Tuesday, 26 May 2020


New face behind two of Whitianga's biggest events

There’s a new face behind two of Whitianga’s most high-profile events that will be building on past success while looking to the future.

Nick Reader has been working in event management for 18 years and will now head up the teams of volunteers behind the Whitianga Half Marathon and the iconic Whitianga Scallop Festival. Having moved to Whitianga in December 2018 with wife, Debbie, and daughters, Sienna and Elise, Nick is excited about the challenges ahead. “We’re just loving it here in Whitianga,” he says. “As a family, we have settled in well and I feel very lucky to now be able to work with the community on what are already two highly successful events.

“Ultimately the reason we do these sorts of events is to bring people into Whitianga, so the customer experience must be the focus. For me, it will be about how we can improve that experience going forward to make these events even more attractive. When you have a successful model to work with - as in the case of both the Whitianga Half Marathon and the Scallop Festival - you are not looking to do anything radical. You tend to aim for around 10 or 20 per cent change just to keep things fresh and moving forward.”

Working alongside the community is also a very important part of how Nick operates. “While there are certainly benefits, these events do also have an impact on people locally. The community generally has been very supportive of these two events, but I want to continue to make sure that as many people as possible can experience the benefits and that any negative impacts are minimised.”

Through his company, Element Events, Nick also runs the Ruapehu Express and Ring of Fire - both popular multi-distance running events - and has worked on numerous community events when he was previously employed by Taupo District Council. He believes Whitianga and the wider Mercury Bay offers huge potential in terms of staging other unique events based on our natural surroundings and the things people here are passionate about.

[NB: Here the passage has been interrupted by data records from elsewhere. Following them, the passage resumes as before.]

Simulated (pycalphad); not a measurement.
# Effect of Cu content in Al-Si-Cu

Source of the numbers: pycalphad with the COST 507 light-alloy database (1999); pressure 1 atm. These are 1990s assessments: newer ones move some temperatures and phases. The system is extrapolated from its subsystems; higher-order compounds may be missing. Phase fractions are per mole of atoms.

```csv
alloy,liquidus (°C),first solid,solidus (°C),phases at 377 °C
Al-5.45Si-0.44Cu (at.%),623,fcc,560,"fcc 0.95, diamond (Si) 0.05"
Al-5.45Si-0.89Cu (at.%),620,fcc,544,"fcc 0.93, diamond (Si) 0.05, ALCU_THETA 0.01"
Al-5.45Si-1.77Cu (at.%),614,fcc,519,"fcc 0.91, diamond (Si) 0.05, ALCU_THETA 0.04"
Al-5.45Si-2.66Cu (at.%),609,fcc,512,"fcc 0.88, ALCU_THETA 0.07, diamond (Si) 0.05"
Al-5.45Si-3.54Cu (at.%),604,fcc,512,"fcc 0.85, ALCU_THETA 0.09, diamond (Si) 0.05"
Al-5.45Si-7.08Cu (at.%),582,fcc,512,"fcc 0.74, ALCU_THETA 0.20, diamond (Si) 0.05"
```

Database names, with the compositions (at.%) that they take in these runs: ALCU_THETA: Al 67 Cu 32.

“It’s important that events fit in with the identity of a place,” says Nick. “We can see with things like the Leadfood Festival and the K2 for example, how they have been driven by local people who are genuinely passionate and they can grow and evolve in quite an organic way. If you look at what else people love about living here, you immediately think of the sea and all that entails - sailing, fishing, diving, waka ama - there is a lot we can explore.”

However, for now, Nick’s focus is firmly on the two major local projects to be delivered this year. “This will be the third Whitianga Half Marathon,” he says. “The first year there were 1,000 entries, last year it was 1,100, so it has already been a fantastic success. One thing I’ll be looking at this year is working with the schools and other community groups to encourage more young people to participate. It might be that they do the half marathon over a number of stages at school and do their last five kilometres on the day of the event so they still get their medal. We want our young people to be fit and healthy, so if events like the Whitianga Half Marathon can support that, then that would be fantastic. It is important to me that the events I’m involved with have as much social benefit as possible for the communities that host them.”

Environmental responsibility is also a priority for Nick as he works through the various planning stages. “Thames-Coromandel District Council have been facilitating workshops for event organisers looking at ways to reduce the environmental impact and that is something I’m definitely looking to explore further, I think there is a lot we can do on that front,” he says.

The Whitianga Half Marathon, sponsored by AON Insurance Brokers, takes place on Saturday, 23 May. A date has yet to be confirmed for this year’s Whitianga Scallop Festival.

Pictured: Nick Reader, the new event manager for the Whitianga Half Marathon and the Whitianga Scallop Festival.